Gill's Exposition of the Entire Bible
The Lord shall send the rod of thy strength out of Zion,.... His royal and powerful sceptre, called the sceptre of righteousness, Psalm 45:6 and is no other than the Gospel, the power of God unto salvation; and which is mighty through him, for the reducing souls to the obedience of Christ; when it comes with power, and works effectually. This was first preached in Zion, or Jerusalem, and went out from thence into all parts of the world; the first ministers of it had their commission there, and were sent from thence to publish it all over the world; see Isaiah 2:3, by means of which the kingdom of Christ was set up and spread in the world; with this rod and sceptre in his hand, he went forth with his ministers, conquering and to conquer, Revelation 6:2. The Jews (r) own this rod to be a rod in the hand of the Messiah, which they seem to understand literally; and have a fabulous notion of its being the same that Jacob, Judah, Moses, Aaron, David, and so every king of Judah, had, down to the destruction of the temple: the Targum in the king's Bible is,
"the Word of the Lord shall send, &c.''
the essential Word.
Rule thou in the midst of thine enemies; or, "thou shalt rule", as the Targum and Arabic version; in the hearts of those who, in their unregenerate state, are enemies: but the arrows of his word being sharp in them, they are brought to submit to him; the everlasting doors are caused to open; he enters in, takes possession of their hearts, and rules there. Or this may be understood of his church in the world, which is his kingdom, and lies surrounded with enemies on all hands; but, in spite of them, and all their opposition, he will support his kingdom and interest.
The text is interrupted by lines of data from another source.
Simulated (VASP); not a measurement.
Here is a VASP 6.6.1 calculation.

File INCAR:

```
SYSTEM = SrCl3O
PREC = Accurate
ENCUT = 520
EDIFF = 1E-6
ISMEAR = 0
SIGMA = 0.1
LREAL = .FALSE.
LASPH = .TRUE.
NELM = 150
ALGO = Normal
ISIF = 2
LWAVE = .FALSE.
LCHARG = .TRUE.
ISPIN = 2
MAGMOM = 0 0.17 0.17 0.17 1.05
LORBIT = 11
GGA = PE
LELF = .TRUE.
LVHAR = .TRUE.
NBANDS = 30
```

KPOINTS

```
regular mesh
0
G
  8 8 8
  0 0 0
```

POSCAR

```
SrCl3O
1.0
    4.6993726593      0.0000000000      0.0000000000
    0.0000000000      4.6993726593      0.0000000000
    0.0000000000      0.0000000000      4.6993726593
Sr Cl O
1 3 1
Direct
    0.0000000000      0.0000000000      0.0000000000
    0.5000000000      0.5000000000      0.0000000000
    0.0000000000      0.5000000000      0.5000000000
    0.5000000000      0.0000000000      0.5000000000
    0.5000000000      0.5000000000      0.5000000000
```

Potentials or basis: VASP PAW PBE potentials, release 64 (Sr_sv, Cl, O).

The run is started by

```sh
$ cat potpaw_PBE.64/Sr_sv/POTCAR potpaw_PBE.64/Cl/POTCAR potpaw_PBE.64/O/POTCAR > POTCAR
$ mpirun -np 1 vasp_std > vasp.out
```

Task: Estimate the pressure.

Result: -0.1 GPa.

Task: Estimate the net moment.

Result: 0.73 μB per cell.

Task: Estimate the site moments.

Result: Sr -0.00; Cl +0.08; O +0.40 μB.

(r) Jelammedenu apud Yalkut in oc. Bemidbar Rabba, fol. 224. 1. Vid. Bereshit Rabba, fol. 75. 1.
Jamieson-Fausset-Brown Bible Commentary
2. the rod of thy strength—the rod of correction (Isa 9:4; 10:15; Jer 48:12), by which Thy strength will be known. This is His Word of truth (Isa 2:3; 11:4), converting some and confounding others (compare 2Th 2:8).
out of Zion—or, the Church, in which God dwells by His Spirit, as once by a visible symbol in the tabernacle on Zion (compare Ps 2:6).
rule thou, &c.—over enemies now conquered.
in the midst—once set upon, as by ferocious beasts (Ps 22:16), now humbly, though reluctantly, confessed as Lord (Php 2:10, 11).